An exemption allowing only the largest independent marketing organizations to sell fixed indexed annuities under the fiduciary rule threatens to create a “monopoly” of distributors. That was the word from an insurance company executive.
The fiduciary rule is “almost turning the FIA business into a monopoly because there will be fewer and fewer IMOs, if the rule goes through, that have the ability to be a financial institution than currently exists today.” That's according to Ron Grensteiner, president of American Equity Investment Life, in a conference call with analysts.
“We’re going from hundreds of IMOs down to maybe, I don’t know, five to 10 that could be an FI (financial institution)” he said.
Under the fiduciary rule, IMOs with an average of $1.5 billion in premium in each of the previous three fiscal years, would qualify for a financial institution class exemption.
Qualifying under the class exemption would allow IMOs and the independent agents they recruit to sell commission-based FIAs under the Best Interest Contract Exemption for Insurance Intermediaries.
Market analysts estimate only about a dozen or fewer IMOs of that size exist in the market. Although that may not strictly qualify as a “monopoly,” a small group of large IMO distributors may end up operating more like a cartel.
The rest of the 350 to 400 other IMOs estimated to be operating in the $60 billion market for FIAs would not even be eligible for the exemption. IMOs close about 60 percent of all FIA sales.
When a company gains a monopoly, or operates as part of a cartel, one or a small group of distributors benefit from undue influence over pricing to the detriment of consumers.
Choices Facing Small IMOs
Smaller IMOs will have to decide whether to leave the FIA business, merge with larger IMOs eligible for the class exemption, or strike agreements or affiliations with IMOs that own broker/dealers or registered investment advisories, Grensteiner said.
American Equity is one of the biggest FIA sellers in the country. The carrier distributes FIAs through IMOs, some of which own broker/dealers or registered investment advisories.
As a result, many of American Equity’s distributors offer avenues for independent agents to qualify under the BICE.
American Equity’s top five IMOs are responsible for about 52 percent of company sales and the top 10 IMOs are responsible for 78 percent of company sales, said Grensteiner.

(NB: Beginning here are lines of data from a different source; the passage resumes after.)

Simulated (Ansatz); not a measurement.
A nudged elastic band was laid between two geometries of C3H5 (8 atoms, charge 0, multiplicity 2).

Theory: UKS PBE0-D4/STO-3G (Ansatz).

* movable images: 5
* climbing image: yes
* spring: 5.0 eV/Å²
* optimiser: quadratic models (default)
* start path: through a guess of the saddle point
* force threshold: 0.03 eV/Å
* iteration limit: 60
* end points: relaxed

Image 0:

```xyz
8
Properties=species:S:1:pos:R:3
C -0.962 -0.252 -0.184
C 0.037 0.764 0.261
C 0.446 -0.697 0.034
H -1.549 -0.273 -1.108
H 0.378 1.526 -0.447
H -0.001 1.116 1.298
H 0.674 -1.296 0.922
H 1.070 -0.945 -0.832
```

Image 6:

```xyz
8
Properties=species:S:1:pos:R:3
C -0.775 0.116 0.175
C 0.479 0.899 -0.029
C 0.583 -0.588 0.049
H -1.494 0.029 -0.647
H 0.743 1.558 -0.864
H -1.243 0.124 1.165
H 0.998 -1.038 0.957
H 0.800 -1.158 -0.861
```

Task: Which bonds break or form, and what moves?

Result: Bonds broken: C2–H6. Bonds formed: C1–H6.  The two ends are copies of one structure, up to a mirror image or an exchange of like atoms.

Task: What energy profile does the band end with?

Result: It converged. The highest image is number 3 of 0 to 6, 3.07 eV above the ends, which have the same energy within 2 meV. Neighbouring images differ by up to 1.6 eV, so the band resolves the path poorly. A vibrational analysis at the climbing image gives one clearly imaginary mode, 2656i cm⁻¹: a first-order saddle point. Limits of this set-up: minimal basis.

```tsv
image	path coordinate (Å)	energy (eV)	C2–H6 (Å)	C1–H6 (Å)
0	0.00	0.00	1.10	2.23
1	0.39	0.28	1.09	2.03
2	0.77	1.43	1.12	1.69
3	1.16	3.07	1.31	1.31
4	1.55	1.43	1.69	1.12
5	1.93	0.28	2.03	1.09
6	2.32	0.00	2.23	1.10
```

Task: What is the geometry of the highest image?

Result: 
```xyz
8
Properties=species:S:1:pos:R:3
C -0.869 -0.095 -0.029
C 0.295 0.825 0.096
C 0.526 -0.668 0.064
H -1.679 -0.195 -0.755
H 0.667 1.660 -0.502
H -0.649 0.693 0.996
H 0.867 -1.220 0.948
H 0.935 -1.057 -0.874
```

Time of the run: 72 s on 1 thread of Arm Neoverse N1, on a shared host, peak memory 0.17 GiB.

An IMO operating as a financial institution under a class exemption would put the marketing company on a par with banks, insurers, broker/dealers and registered investment advisors.
Financial institution status is critical for IMOs because a financial institution is required to guarantee that the terms of the BICE are upheld. BICE is required for fixed indexed and variable annuities purchased with qualified retirement money.
The fiduciary rule raises standards for investment advice and financial products sold into retirement accounts.
Opponents of the rule have sought to delay its implementation but three federal judges have sided with the DOL, with the latest court decision handed down late Wednesday.
Many of the DOL’s requirements for IMOs may “arbitrarily and unnecessarily” prevent highly qualified IMOs from obtaining financial institution. Even with an exemption for IMOs finalized before April 10, eligible IMOs may not have enough time to meet the requirements, said American Equity CEO John Matovina.
DOL officials have proposed extending the compliance period for IMOs that qualify for a class exemption until August 2018.
A 30-day comment period on the IMO exemption ends later this month.
Company Beat Estimates
American Equity on Wednesday reported fourth-quarter net income of $120.8 million.
Net income was $1.35 per share, the company said. Earnings, adjusted for investment gains, came to 63 cents per share.
The results exceeded Wall Street expectations. The average estimate of four analysts surveyed by Zacks Investment Research was for earnings of 57 cents per share.
Fourth-quarter revenue came to $622.8 million. Its adjusted revenue was $475.6 million.
For the year, the company reported profit of $83.2 million, or 97 cents per share. Revenue was reported as $1.85 billion.